The Corner

Fiscal Policy

Taxing Unrealized Capital Gains: A Bad Idea That Just Won’t Die

(alfexe/Getty Images)

Vampires are — so the stories go — extremely difficult to kill, and so it’s somehow appropriate that the same is true, but in reality, of predatory tax proposals.

The Wall Street Journal

President Biden expressed support for a proposal under consideration in the Senate to place an annual income tax on billionaires’ unrealized capital gains.

The potential tax increase, being pursued by Senate Finance Chairman Ron Wyden (D., Ore.), would be among a number of tax provisions that Mr. Biden is seeking to pay for a proposed $3.5 trillion spending plan that encapsulates much of his first-term agenda. It is an alternative to some administration tax ideas that have flopped in Congress, and it would generate money from the wealthiest sliver of Americans, whose incomes can be a fraction of their wealth.

It is not unknown for a tax to begin life by being levied on “the wealthiest sliver of Americans,” but, over time, for it to catch more and more people in its web. As I wrote in March in response to a wealth tax proposed by (surprise!) Elizabeth Warren:

When a “permanent” income tax was introduced after the passing of the 16th Amendment, there were not many victims, and they didn’t suffer much. Less than 1 percent of the population paid income taxes at the rate of only 1 percent of net income. I understand that changed.

Back to the WSJ:

The idea is that for billionaires only, annual gains in wealth would be treated as income. So under current law, someone whose net worth rose to $22 billion from $20 billion and sold nothing would have no income. Under Mr. Wyden’s proposal, that person would have $2 billion of taxable income.

One challenge for the proposal is that it would need to deal with losses, and the prospect of the government sending large checks to billionaires is politically unappealing. Lawmakers could allow deductions for annual losses while also imposing limits on those deductions or allowing them to carry forward to offset gains in future years.
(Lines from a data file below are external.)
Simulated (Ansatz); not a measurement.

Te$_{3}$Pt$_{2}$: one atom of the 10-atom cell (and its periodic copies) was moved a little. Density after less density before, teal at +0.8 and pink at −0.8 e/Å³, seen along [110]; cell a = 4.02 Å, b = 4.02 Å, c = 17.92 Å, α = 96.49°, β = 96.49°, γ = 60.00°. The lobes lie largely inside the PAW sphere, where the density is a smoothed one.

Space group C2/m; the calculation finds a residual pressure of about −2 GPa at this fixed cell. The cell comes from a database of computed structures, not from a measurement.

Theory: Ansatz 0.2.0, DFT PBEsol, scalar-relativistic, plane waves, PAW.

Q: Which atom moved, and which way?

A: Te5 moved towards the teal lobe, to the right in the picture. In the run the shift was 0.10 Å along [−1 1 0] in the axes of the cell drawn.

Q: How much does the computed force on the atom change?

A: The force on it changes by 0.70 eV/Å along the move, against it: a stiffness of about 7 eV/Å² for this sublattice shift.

Mr. Wyden has been working on the idea of annual taxes on unrealized gains for several years, and its adoption would mark a significant change to U.S. tax law that would redefine taxable income for a few hundred people. It would affect billionaires such as Jeff Bezos and Warren Buffett.

There is no official revenue estimate yet, but a similar proposal targeted at a larger group—the top 0.1% of households—would raise about $750 billion over a decade, according to a 2019 estimate from tax professors Lily Batchelder and David Kamin, who are now both senior Biden administration officials.

So the first hint of the future extension of such a tax is already there. The Wyden proposal affects a “few hundred” people, but the Biden administration contains two academics (it’s always worth remembering that class warfare is primarily managed from within the elite) who had already proposed something similar for the top 0.1 percent of households, still a tiny number, but the ratchet has to start somewhere.

The authors of the WSJ report (Ken Thomas and Richard Rubin) highlight other practical difficulties with such a tax:

The proposal would be very difficult for the Internal Revenue Service to implement and enforce, partly because of the challenge of valuing illiquid assets, said Andrew Moylan, executive vice president of the National Taxpayers Union Foundation. The resulting revenue stream could be volatile, and the proposal could make it harder for founders of large companies to maintain control….

The system doesn’t need to be perfect in addressing every complexity, and policy makers should focus on making it easy to administer and hard to avoid, said Ari Glogower, a tax law professor at Ohio State University.

“You want to design a system that’s going to raise revenue and avoid the most substantial gaming opportunities,” he said.

Translation: We need to stick it to the taxpayer.

There are plenty of other objections to taxing unrealized capital gains and, writing back in 2019, David Bahnsen responded to an earlier, broader (“millionaires and billionaires” were to be targeted) Wyden proposal with a thorough demolition job here.

I’d add this to what David had to say. A tax on an increase on unrealized (and, of course, possibly ephemeral) gains is only on the most stretched of interpretations a tax on income. In reality it is a tax on wealth, and one thing that wealth taxes do is redefine the relationship between the individual and the state. To be sure, it is “only” a tax on a portion of a wicked billionaire’s wealth, but (to repeat myself) the ratchet has to begin somewhere.

As I tweeted here:

A wealth tax is a sophisticated, lighter touch derivative of feudalism, but the core of it is the same: The state (“the king”) has, theoretically, a call on everything you own.

That’s not where we should want to be headed.